Historical Materialism - Criticisms

Criticisms

Philosopher of science Karl Popper, in his Conjectures and Refutations, critiqued such claims of the explanatory power or valid application of historical materialism by arguing that it could explain or explain away any fact brought before it, making it unfalsifiable.

In his 1940 essay "Theses on the Philosophy of History," scholar Walter Benjamin compares historical materialism to The Turk, an 18th Century device which was promoted as a mechanized automaton which could defeat skilled chess players but actually concealed a human who controlled the machine. Benjamin suggested that, despite Marx's claims to scientific objectivity, historical materialism was actually quasi-religious. Like the Turk, wrote Benjamin, "he puppet called 'historical materialism' is always supposed to win. It can do this with no further ado against any opponent, so long as it employs the services of theology, which as everyone knows is small and ugly and must be kept out of sight." Benjamin's friend and colleague Gershom Scholem would argue that Benjamin's critique of historical materialism was so definitive that, as Mark Lilla would write, "nothing remains of historical materialism but the term itself.

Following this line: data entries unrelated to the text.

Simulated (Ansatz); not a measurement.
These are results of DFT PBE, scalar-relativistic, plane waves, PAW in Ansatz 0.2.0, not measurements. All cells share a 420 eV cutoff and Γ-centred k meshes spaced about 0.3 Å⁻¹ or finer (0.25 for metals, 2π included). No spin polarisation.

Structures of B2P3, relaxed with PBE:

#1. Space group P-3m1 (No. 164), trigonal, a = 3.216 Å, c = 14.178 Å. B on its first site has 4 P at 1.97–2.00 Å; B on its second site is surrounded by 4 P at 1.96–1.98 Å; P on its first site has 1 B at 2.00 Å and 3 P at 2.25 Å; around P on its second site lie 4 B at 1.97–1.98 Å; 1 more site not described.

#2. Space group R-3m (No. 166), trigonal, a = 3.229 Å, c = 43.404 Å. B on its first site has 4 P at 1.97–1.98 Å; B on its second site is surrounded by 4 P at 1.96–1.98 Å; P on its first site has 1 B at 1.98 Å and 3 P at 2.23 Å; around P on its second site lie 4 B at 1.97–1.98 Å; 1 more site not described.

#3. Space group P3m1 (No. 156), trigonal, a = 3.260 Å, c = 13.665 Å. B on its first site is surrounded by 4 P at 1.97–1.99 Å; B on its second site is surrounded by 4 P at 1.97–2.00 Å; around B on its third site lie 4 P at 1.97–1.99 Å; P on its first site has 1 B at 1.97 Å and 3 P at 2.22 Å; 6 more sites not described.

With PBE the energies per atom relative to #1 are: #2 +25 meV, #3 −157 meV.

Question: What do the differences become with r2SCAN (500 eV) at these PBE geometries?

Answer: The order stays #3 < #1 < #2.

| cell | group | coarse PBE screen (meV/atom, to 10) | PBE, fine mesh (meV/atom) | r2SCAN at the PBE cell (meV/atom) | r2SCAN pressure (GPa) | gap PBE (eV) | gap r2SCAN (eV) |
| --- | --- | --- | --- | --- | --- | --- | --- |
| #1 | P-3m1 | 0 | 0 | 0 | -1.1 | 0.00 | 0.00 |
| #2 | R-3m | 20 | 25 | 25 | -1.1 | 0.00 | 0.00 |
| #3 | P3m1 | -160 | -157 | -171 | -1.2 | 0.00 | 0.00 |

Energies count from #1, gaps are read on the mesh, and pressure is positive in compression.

Underlying the dispute among historians are the different assumptions made about the definition or concept of "history" and "historiography". Different historians take a different view of what it is all about, and what the possibilities of historical and social scientific knowledge are.

Broadly, the importance of the study of history lies in the ability of history to explain the present. John Bellamy Foster asserts that historical materialism is important in explaining history from a scientific perspective, by following the scientific method, as opposed to belief-system theories like Creationism and Intelligent Design, which do not base their beliefs on verifiable facts and hypotheses.